I thought I would share a couple photos of some interesting old fileslips.
The language is Kashaya Pomo, and the linguist is the late Robert L. Oswalt, or RLO, as his groupies refer to him (there is at least one other such groupie here, @neilalexanderwalker!). He used an interesting glossing notation that isn’t terribly common, but is also not unique to him.
In the first card, we see RLO investigating some uses of a form cus’uya·dúʔ which means something like ‘with corners’. What’s interesting is how he glosses the sentence, using subscripts rather than vertical alignment. The advantage of that, of course, is that you only need a transcription tier and a translation tier to get a fairly robust “gloss” of each source word.
Here’s the relevant bit:
ʔahca1 cus’uya·dúʔ2 qawiw3 e·4 maʔu5
This5 house1 is4 built3 with2 corners2.
Admittedly, it’s not easy to read. But it seems easy to write. Note that the form in question, cus’uya·dúʔw2, has two corresponding forms in the translation, ‘with’ and ‘corners’, and we know that because both of those forms are subscripted with 2 in the translation.
It’s also interesting to note that RLO seems to have done this subscripting “alignment” work after having taken down the transcription and the translation, since the subscripts are written in pencil, not pen, which makes sense, since it kind of sucks to make someone wait unnecessarily, and figuring out the numbering would be a drag during the actual conversation.
There’s more, check out this one:
ʔama·1ṭ’í2 ʔihya3wi4 qhale5 híyeʔ6 puhšacʰqʰ7
The wind3 everything1,2 blew7S into7 a pile7 against6 the tree5
This one’s even trickier. Note the special subscript blew7S in the translation. What this means is that the gloss blew is glossing the suffix of the source form numbered 7, not the whole form. Of course, there is no indiciation here of where the morphological boundary is in the form puhšacʰqʰ (I believe it goes puhšacʰ-qʰ, but @neilalexanderwalker can correct me if I’m wrong!).

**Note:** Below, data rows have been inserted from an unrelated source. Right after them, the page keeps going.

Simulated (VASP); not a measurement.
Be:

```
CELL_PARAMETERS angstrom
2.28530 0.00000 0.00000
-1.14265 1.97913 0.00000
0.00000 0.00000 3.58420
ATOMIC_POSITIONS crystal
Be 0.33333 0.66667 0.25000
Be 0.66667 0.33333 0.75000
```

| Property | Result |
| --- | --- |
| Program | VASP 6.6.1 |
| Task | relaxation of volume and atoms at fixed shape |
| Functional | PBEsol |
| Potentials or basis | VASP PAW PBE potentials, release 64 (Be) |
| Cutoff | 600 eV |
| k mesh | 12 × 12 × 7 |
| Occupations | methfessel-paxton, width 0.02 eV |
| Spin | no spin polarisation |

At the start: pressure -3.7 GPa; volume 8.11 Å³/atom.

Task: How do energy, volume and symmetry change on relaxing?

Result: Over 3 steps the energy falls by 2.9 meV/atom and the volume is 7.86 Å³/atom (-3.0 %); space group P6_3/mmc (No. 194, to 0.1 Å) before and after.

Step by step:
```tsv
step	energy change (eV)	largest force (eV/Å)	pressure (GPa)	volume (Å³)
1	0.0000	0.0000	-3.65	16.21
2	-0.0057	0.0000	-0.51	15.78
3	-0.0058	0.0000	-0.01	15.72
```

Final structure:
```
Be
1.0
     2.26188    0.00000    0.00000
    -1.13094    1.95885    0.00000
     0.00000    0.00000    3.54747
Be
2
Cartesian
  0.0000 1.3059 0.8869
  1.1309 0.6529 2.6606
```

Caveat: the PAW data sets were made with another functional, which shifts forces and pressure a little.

Personally I see a lot of advantages to this system when it comes to writing…
…on paper.
Of course, the real question is, what could we get a computer to do to help us handle this “alignment” process more efficiently? Obviously FLeX-style semi-automatic glossing is part of the picture.
By the way, this notation (sans the affix bit) actually goes back quite a ways; Wilhelm von Humboldt used it when glossing Classical Nahuatl back in the day. (See the Humboldt reference via the Lehmann reference in Wikipedia, because I’m lazy.)